This week, the BBC reported on UK Prime Minister David Cameron’s statement that aid recipients should protect human rights, including the humane treatment of homosexuals. It launched a discussion of what could become a new form of aid conditionality long practiced by donor countries, but more typically in favor of the adoption of certain types of economic policies and governance structures.

Of course, there is a touch of bitter irony in the demand — while a full 41 of 54 commonwealth countries have laws banning homosexuality, in most cases these are legacies of British Imperial law.

In various African countries, leaders rebuffed the proposal.

From the Ghanaian Minister of Trade and Industry, Hannah Tetteh:

Our society does not accept the practice of gays and lesbianism

A Zambian government spokesman said they will not enact pro-homosexuality laws to get British aid. And in Uganda, the proposal caused a “fury.”

This may emerge into one of the great North-South values clashes in the years to come. While democratic practices have often been attached to loan conditions, virtually no leaders  have taken the public stance that they actually oppose democracy, even if they undermine the institution in practice. In the case of homosexual tolerance, however, given low public support, leaders are taking stark and uncompromising positions, and some countries are looking to toughen their approach rather than the reverse.

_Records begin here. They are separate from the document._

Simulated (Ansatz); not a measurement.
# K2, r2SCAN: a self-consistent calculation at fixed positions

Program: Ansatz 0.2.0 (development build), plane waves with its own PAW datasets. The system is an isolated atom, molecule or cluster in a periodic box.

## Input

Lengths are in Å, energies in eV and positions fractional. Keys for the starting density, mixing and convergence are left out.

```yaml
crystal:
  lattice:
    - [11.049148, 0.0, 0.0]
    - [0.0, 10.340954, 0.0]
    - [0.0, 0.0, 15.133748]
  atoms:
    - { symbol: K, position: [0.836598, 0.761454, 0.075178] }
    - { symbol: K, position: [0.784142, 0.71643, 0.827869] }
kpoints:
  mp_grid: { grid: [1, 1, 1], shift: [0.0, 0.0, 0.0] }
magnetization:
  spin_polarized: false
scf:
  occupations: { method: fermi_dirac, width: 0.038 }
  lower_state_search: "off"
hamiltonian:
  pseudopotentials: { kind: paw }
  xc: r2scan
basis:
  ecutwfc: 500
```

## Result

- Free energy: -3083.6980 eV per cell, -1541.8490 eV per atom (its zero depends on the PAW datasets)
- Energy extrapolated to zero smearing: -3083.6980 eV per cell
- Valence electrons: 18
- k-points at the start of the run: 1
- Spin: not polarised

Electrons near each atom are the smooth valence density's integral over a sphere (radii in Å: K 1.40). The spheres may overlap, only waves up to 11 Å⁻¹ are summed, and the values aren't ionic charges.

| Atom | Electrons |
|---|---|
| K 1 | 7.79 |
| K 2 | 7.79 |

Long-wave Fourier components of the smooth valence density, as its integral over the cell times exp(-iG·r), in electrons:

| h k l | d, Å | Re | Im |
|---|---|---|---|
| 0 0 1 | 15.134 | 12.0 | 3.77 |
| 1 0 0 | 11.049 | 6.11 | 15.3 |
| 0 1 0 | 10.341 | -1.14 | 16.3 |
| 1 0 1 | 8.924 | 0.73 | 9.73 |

(See my recent post about the extent of harsh treatment towards gays around the world, especially in Africa.)

About Evan Lieberman

I am a Professor of Political Science at MIT, and I conduct research, write, and teach about development, ethnic politics, and research methods.

Discussion

4 thoughts on “Gay tolerance as possible UK aid conditionality

  1. I thought this might be particularly relevant in the Malawian case, but what’s interesting is that in Malawi, the British are distancing themselves from this notion. In the Malawian case, at least, there are also general human rights concerns that the UK can claim are barriers for donors.

    Interestingly, though, some LGBT organizations in Africa are opposed to the link between gay rights and foreign assistance, preferring that aid be continued even in the absence of equality.

    Posted by dadakim | November 5, 2011, 3:46 pm
  2. Hi Evan (and Kim,)

    Interesting posts. It seems David Cameron either doesn’t know about or is out to reverse Neumayer’s (2003) findings that human rights conditions on aid are rarely if ever enforced in bilateral aid allocations.

    Even, I really like your point regarding public stances on democracy versus homosexuality. I am particularly interested in how changes in aid flows for AIDS are pushing sexual diversity issues.

    The Malawi case does seem to be a bit different since the UK has actually initiated aid reductions and the DPP has repeatedly claimed that these aid reductions (as well as the recent protests) are just because of gay rights. Additionally, the claims of local sexual rights activists that reductions in aid might create a backlash against gays is certainly one that you don’t hear much from the donor side. And even though Trapence and Mwakusungura are silent according to the link Kim posted, this has been Trapence’s position for more than a year and was publicized throughout the 2010 sodomy case.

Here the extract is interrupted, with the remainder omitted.